This framework yields important insights. Conventional wisdom is that the fast-paced growth expected for many of the cities in Tiers 3 and 4—the result of national economic growth and convergence—makes all 230 cities within these tiers ripe for investment. But segmentation shows this not to be the case, given what current conditions say about the longer-term health of their economies. Indeed, the best opportunities for the majority of MNCs and domestic brands will be limited to between 40 and 79 of the country’s 286 prefecture-level cities, all within the top five strata of our hierarchy.
The top three strata, consisting of 40 cities, will provide the primary opportunity for most consumer companies. The fourth stratum, which includes another nine cities, provides a secondary opportunity to consider. Beyond that, only companies already deeply penetrated throughout China are likely to consider the 30 cities in the fifth stratum. Neither MNCs nor most domestic brands are likely to consider investing in cities in the remaining six strata, except in specific situations.
Just as there are vast variations in consumption patterns between different cities across China, so there are between consumers in any given city—differences in their means, preferences and behaviors. Simply put, some consumers will drive spending growth more than others. Identifying, understanding and meeting their needs should be fundamental to the growth strategy of consumer-facing businesses.
The middle class is often seen as the big opportunity for consumer goods companies. But there is no agreement on the definition of a middle-class consumer. The World Bank defines the middle class as those people who can afford daily expenditure of $10 to $50—an enormous range in purchasing power. Moreover, income does not necessarily denote purchasing power. Neither does it reflect a consumer’s willingness to spend or his or her access to consumer goods. In China and other emerging markets, the challenge of distribution and logistics is significant, which is one reason why access to the Internet can be so important. Additional insight is needed.

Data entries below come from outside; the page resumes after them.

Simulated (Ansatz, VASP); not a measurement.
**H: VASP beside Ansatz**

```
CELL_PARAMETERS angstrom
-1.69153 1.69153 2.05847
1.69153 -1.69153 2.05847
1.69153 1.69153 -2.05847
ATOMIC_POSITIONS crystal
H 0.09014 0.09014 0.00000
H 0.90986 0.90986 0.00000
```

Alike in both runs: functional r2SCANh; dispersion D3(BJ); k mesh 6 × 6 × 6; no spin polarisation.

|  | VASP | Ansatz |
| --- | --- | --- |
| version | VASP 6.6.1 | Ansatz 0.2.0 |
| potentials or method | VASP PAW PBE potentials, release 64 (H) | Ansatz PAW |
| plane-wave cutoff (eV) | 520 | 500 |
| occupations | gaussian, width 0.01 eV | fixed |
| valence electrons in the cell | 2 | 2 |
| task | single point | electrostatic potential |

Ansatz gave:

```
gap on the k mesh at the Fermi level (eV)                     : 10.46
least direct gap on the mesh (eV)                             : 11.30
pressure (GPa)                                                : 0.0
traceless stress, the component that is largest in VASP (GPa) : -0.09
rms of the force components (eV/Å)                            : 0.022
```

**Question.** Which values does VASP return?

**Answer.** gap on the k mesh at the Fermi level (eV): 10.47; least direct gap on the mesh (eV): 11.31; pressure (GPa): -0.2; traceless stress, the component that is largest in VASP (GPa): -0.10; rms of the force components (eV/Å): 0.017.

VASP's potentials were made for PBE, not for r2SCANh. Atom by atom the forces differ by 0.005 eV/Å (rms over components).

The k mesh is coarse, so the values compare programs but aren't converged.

The Connected Spenders framework therefore identifies those who are willing to spend spare cash once basic essentials have been bought and who have access to the Internet. Research shows that Connected Spenders will account for 80 percent of the aggregate growth in consumption in the next decade. For consumer-facing businesses seeking to grow in China, these are the consumers whose needs will have to be addressed. Here are some key facts about this newly defined cohort:
— The numbers In 2014 there were 368 million people—27 percent of the total population—living in Connected Spender households across all City Strata. These households accounted for 44 percent of total consumer spending. Connected Spenders will grow by 60 percent to about 590 million people by 2025, accounting for 41 percent of the population. Their collective spending power will rise from 44 percent of the total today to 60 percent in 2025.
— Their income Connected Spenders are more educated, urban and younger than consumers overall, so it may not be surprising that they have higher average incomes—though they are far from rich. Their average annual household income was 120,600 yuan ($19,000) in 2014, compared with just over $72,000 for all households in the United States. Only 12 percent reported monthly household income of more than 20,000 yuan ($3,100), or $85 a day.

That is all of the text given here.